Minimal tooling to keep track of Score-P Profiles + Traces.

These details have not been verified by PyPI

Project description

scorep-db

Minimal tooling to keep track of Score-P Profiles + Traces. It relies on Score-P's metadata collection abilities.

Until version 1.0 is reached, this is a proof of concept. Metadata schema structure may change without notice before version 1.0.

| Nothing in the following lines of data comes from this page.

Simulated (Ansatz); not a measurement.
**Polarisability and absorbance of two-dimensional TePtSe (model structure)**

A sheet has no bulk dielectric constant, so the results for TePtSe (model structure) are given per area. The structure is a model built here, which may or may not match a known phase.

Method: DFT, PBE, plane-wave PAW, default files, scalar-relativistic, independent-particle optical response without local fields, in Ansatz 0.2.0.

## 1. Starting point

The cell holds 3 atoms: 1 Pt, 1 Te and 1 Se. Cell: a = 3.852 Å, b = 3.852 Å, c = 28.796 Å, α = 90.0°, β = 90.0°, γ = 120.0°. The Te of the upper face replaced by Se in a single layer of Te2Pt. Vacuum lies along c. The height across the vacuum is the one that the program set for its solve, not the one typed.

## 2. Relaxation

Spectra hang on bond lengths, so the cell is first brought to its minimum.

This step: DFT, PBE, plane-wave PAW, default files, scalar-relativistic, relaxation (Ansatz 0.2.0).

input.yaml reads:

It currently relies on feature branches of Score-P and master branch of cubelib.

Find the repository here.

Install

Either install via pip

pip install scorep-db

or from source (git).

scorep-db commands

scorep-db add          <config> [offline|online] <path/to/experiment>
scorep-db query        <config> [offline|online] <path/to/query.sparql>
scorep-db download     <config> [offline|online] <path/to/download_query.sparql> <target/path>
scorep-db health-check <config> [offline|online]
scorep-db merge        <config>
scorep-db get-id                                 <path/to/experiment>
scorep-db clear        <config> [offline|online]

Brief explanation:

add: Adds an experiment to the database
query: Query the database with a sparql query file
download: Download test cases according to a certain query the the target_path. The query must follow some structure (see below)
health-check: Test, if the databases are available
merge: Merges an offline database into a online database
get-id: Get the Score-P Experiment ID (same as scorep-info show-metatadata --experiment-id)
clear: Delete everything within the selected database.

Query

See directory example/query/ for some queries.

Download Query

The download capability currently relies on a query with a special format. The query must be based on the following minimal example. It is critical, that the results ?Experiment and ?storePath are in the result. It does not matter, if they are upper or lower or mixed case.

PREFIX scorep: <http://scorep-fair.github.io/ontology#>
PREFIX rdf: <http://www.w3.org/1999/02/22-rdf-syntax-ns#>

SELECT ?Experiment ?storePath
WHERE {
  ?Experiment rdf:type scorep:Experiment ;
              scorep:storePath ?storePath .
}

The query above will download all experiments into to specified target path. The name will be (some random) uuid name, so no renaming takes place.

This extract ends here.